Newbies Should Have Access To Training Wheels

My post yesterday, nominally about motivation for illicit RMT, drew a fair amount of debate over my assertion that dual spec enables a more solo/group-friendly hybrid playstyle.

One of the comments came from Shintar, a blogger who has all four of WoW's healing classes at 80 and a post about how only the hardcore need dual specs on his blog about being a healer. I would imagine that he's got the basic skillset reasonably well down. But what about those of us who actually need to LEARN to play?

A huge part of the value of the low level group game is the opportunity for players to learn group roles (i.e. aggro control for DPS, tanking and healing for everyone else) in easier content, so that we don't arrive in Northrend clueless. Does it really make sense to turn around and tell newbies to try and learn with irrelevant solo talent builds? When did Gevlon of all people become an advocate for players not doing everything in their control to ensure the success of the group?

A strange place for a gold sink
The irony is that high end players - until the very top of the min-max curve anyway - actually have less need for dual specs than newbies. Solo mobs have gotten so easy to kill that a raid-geared healer would be losing more time to refilling their mana bars after swapping over to their DPS spec than if they just killed the mobs on their healing spec. It's the undergeared lowbie who needs all the help they can get with the appropriate spec for their current activity.

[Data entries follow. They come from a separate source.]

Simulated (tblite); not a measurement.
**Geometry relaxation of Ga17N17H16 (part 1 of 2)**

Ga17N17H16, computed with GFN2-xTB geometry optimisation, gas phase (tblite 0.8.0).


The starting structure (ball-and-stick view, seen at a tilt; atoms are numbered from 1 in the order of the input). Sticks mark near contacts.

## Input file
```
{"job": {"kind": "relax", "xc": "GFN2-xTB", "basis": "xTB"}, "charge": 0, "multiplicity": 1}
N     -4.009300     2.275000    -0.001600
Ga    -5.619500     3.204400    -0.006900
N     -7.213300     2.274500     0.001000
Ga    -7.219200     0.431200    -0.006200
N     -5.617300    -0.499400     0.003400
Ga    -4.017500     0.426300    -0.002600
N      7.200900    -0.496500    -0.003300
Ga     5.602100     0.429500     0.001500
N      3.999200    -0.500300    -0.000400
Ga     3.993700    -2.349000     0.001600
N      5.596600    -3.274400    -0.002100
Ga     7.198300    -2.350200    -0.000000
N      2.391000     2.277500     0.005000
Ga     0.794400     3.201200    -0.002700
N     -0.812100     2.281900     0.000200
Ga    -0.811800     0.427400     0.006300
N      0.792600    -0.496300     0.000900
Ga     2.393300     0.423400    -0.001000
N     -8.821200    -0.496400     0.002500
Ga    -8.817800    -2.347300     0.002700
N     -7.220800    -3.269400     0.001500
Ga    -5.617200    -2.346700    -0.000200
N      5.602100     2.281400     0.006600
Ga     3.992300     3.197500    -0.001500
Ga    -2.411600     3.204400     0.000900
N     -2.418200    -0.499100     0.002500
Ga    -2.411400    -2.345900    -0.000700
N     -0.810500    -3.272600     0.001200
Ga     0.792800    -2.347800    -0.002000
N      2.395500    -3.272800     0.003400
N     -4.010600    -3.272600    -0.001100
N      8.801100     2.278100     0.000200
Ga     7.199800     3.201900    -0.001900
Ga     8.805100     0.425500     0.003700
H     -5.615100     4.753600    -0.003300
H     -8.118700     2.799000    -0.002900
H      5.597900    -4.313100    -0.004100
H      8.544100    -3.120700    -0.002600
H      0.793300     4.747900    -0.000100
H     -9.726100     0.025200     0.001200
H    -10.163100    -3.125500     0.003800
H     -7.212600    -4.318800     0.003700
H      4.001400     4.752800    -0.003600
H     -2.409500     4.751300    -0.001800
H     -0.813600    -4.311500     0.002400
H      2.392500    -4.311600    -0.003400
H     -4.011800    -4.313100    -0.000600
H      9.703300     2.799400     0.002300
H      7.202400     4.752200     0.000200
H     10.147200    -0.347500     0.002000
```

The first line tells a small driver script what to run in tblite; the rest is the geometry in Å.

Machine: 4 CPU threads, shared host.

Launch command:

You could argue that the better fix would be to scale respec costs to character level, instead of lowering the price of dual spec. Switching to a group spec for the weekend and then swapping back to a solo spec afterward means dungeon run price tags of 6G, 25G, 45G, 65G, 85G, and 100G thereafter. That number is nigh trivial for level 80's, and nigh ruinous for most level 40's. Or, if you really wanted to, you could argue that the dual spec feature shouldn't be available at all to players too low to take full advantage of it (which I'd say is no longer true by level 40).

What does not make sense is to restrict the feature ONLY for players who do not have a level 80 main paying their bills. Dual spec affects gameplay far more than any mount training ever did, and that makes it a bad place to put a gold sink (i.e. a timesink, since gold ultimately costs time to earn).

Sunday, March 14, 2010

The Rise of Prerequisite Timesinks and Illicit RMT

Last week, Suzina at Kill Ten Rats set off a 100+ comment firestorm with a post admitting that she had purchased gold from a goldseller to to unlock the dual spec feature on her new WoW character.

In the keylogger-infested era that we live in, it is hard to separate the action itself from the social consequences of the illicit RMT trade - consequences that have driven prominent WoW bloggers like Rohan and Big Bear Butt to call for "legalization" of gold sales in the last week.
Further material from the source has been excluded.